Search Battle Heading to Video
loid_void wrote to mention a Wired story covering the video search battle between the major portals. From the article: "As millions of broadband subscribers who missed a wardrobe-malfunction moment on TV can attest, the internet can be a convenient resource for finding much-talked-about events on video. Large net portals and a handful of smaller sites are looking to change that. In recent weeks, Yahoo, Google and MSN have each rolled out services designed to make it easier to upload or locate video online. The portals' rollouts come as a handful of startups and independent film sites are creating tools to make putting video online nearly as simple as publishing text."

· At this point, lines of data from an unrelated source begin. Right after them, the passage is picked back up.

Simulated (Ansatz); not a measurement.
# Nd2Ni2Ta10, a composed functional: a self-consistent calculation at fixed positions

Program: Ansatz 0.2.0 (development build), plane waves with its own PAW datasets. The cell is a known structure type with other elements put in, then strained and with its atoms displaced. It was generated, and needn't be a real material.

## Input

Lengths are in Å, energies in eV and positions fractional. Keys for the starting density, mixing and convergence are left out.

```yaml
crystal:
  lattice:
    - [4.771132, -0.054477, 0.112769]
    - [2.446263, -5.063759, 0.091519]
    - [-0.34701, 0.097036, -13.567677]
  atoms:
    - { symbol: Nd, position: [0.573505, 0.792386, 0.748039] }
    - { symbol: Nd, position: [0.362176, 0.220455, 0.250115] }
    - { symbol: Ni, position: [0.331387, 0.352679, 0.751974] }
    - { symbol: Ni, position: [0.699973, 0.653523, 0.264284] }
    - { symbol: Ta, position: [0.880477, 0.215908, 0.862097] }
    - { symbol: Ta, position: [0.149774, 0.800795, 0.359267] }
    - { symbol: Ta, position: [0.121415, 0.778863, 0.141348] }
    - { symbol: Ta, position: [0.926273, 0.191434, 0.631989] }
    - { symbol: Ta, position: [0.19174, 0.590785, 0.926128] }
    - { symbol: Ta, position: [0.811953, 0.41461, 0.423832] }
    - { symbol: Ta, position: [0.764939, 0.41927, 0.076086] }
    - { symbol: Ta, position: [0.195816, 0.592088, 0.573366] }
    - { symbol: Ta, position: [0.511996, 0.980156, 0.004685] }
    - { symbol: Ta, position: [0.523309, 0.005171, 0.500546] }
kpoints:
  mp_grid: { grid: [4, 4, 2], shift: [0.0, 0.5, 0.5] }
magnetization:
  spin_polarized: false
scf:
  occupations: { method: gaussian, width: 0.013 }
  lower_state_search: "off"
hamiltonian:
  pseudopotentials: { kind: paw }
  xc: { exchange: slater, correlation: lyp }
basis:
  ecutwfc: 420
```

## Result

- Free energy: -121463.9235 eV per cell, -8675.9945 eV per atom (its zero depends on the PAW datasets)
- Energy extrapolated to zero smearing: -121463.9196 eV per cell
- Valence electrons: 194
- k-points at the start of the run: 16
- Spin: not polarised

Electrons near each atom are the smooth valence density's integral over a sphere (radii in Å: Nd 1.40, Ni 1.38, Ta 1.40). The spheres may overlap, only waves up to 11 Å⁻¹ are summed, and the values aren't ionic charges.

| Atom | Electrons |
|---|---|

While being able to search for video and images is great and all, I wonder if much more significant effort should be put into improving plain old text (technically, html/pdf/ps/doc/etc) document retrival?
It seems that on the major search engines (google/yahoo/msn), there hasn't been any radical improvement in this area since google first came onto the scene.
And, right now, it's not like these search engines are sufficiently close to perfection yet that there's little room for improvement. For a good number of types of queries, the signal to noisy ratio can be bit too low.
A good search engine will reliably steer people towards what they are looking for
If people who aren't looking for Mr. Goat-Se end up seeing him "on accident", that's a sign that the search engine sucks.
I don't care if it's 90,000 hectares. That lake was not my doing.
I like your solution, and I think it will happen eventually, but it's much more politically charged than you realize. If you think that everyone will be happy when it's possible for anyone to get "shit sex videos" on demand (even if they themselves never see them), you've got another think coming -- there are many, many people who think that there are some things that should not be available to anyone. Kiddie porn would be one obvious example.
I don't care if it's 90,000 hectares. That lake was not my doing.
Google would have a hell of time being a copyright cop; better to leave this function to the constantly shifting "grey" p2p world.
[1] unless the recent idea of a "permission culture" has overtaken your worldview.